By G. Jeffrey MacDonald
As a volunteer disaster chaplain in New York City, Fr. Joe Parrish is always ready to help those reeling from devastating losses to find their footing and take first steps after a fire, flood, or gas explosion.
This week, however, he’s gearing up in his clerical collar and official green vest to help those who might find exactly what they came for: a close encounter with Pope Francis. Some might have trouble functioning and need a stable presence to keep them safe.
“People are generally just overcome with emotion because they just saw the pope,” the Rev. Parrish said. “I can imagine all kinds of scenarios.”
As usual, this retired priest from the Diocese of New Jersey has no idea where he will be until he’s needed. Even the pope’s exact route has been a tightly guarded secret for security reasons.

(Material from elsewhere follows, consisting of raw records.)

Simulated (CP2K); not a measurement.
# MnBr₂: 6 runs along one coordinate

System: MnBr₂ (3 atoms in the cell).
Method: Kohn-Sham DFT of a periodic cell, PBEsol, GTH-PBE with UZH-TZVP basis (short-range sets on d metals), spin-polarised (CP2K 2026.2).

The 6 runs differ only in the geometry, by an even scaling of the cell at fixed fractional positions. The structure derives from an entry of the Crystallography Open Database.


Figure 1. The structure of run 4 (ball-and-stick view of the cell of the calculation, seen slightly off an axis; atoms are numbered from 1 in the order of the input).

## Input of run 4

When Parrish gets the nod, it might be to the United Nations, where public fanfare and strong emotions are sure to surround the pope’s morning address to the world. Or he could be summoned to Central Park, where Francis will process at 5 p.m., or inside Madison Square Garden, where he’ll celebrate Mass an hour later. Fr. Parrish will go to wherever he is needed.
Should Parrish find someone distraught or rendered immobile by the moment, his plan will be to help them return to a state in which they can make wise decisions and avoid the danger that comes with being out of one’s head. He might pray with the person, but it’s not likely.
“We actually rarely pray with people,” Parrish said. “People pray when they’re calm and collected or have a specific point of concern or issue. Generally when people are overcome, they just sort of — they shut down. They don’t know what to do. And they’re not safe, not to themselves or anybody else, if they’re standing at the corner of 5th Avenue and 110th Street and they can’t move.”
Providing help in these moments becomes a matter of calmly guiding a person, step by step from overwhelmed to coping. It involves being a pastoral presence when no one else is there to do it.
In the wake of disaster, for instance, other priests say a Mass to grieve the dead, Parrish said. They’re trained to lead a service, but not necessarily to be present with people. That’s where Parrish comes in.
“I’m the religious person who helps care for the family and also fends off the TV crews,” Parrish said with a chuckle. “It’s kind of an odd ministry.”
For Parrish, chaplaincy provides a way in retirement to represent Christ and his church in the world. He’s been a chaplain to detained, undocumented immigrants at the Elizabeth Contract Detention Center in New Jersey since his days as a parish priest at St. John’s Church in Elizabeth, where he served for 24 years.
Though he retired from congregational ministry two years ago, he still takes a few disaster chaplaincy assignments every month. He lives in Manhattan and finds his city of 8.4 million can almost always use his help.
When this week’s opportunity came up, he needed no convincing. Being on scene for the pope’s visit is exciting even for the chaplain, who discerns in the pope a powerful presence. He expects chaplains of every denomination feel the same way and will turn out to be near him.
“Spiritual moments are kind of our specialty,” Parrish said.